The Best Place on Earth, Provided You Grow Your Own Tobacco and Distill Your Own Whisky
Every year, the BBC fashions a slightly modified UN press release into an slightly breathless news story, advising Britons to sell their homes and relocate to Scandinavia. "Norway is the best place in the world to live while Niger is the least desirable, according to an annual report by the United Nations." The results rarely change; Oslo, say the sages at Turtle Bay, is the greatest place on Earth.
In fairness, the BBC concedes that the "consistently high rating for desirable living standards, is, in large part, [due to] the result of the discovery of offshore oil and gas deposits in the late 1960s," though it should also be pointed out that oil-free Sweden also tops the UN rankings. While many critics challenge the study's metrics, after a few days in Oslo let me address only one: the jaw-dropping rates of taxation.
For instance, a Reason-reading Norwegian friend (who, incidentally, works in parliament) points out that "For a bottle of Jack Daniels (1 liter), you'll pay approximately 250NOK in taxes….That`s about $41." Because it is 120 proof—alcohol is taxed both by strength and volume—this small bottle of Absinthe would earn the government $62.70 in tax revenue.
The state run liquor store is admirably honest, calling itself Vinmonopolet ("The Wine Monopoly") and declaring on its website a goal of "remov[ing] the private profit motive from sales of wine, spirits and strong beer." The party cadres staffing the shops are on the lookout for those who might abuse their drinking rights: "Vinmonopolet's shop assistance (sic) are in direct contact with their customers, creating optimal conditions for exercising social control."

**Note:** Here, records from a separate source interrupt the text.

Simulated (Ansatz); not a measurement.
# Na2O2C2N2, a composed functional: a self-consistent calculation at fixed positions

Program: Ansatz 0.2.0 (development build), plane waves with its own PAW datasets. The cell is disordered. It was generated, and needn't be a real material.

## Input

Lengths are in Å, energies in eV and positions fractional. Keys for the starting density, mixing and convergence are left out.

So how much were my delicious Marlboro Lights? A pack of 20 will set you back $15, though only half the country is dumb enough to submit to state price gouging. A recent study showed that, in 1990, 91 percent of Norwegians purchased their cigarettes within Norway. After a steep rise in taxes, that number shrunk to 52 percent by 2008 (I write this from just over the border in Sweden, where my 81-year-old host just returned from a beer, wine, and vodka junket in Germany). But all of this tax revenue, my parliamentary comrade told me in an email, is well spent: "An article in the newspaper Aftenposten on Thursday showed that a cow in Norway is subsidized with up to 40,000 NOK ($6,777) a year of taxpayer's money."
It is a lovely country, full of terrifyingly nice people, but after five days, I can no longer afford to subsidize Bessie in Bergen or Jens' rheumatism prescription. I am taking donations, though, after discovering that my taxi ride to the airport will cost $122.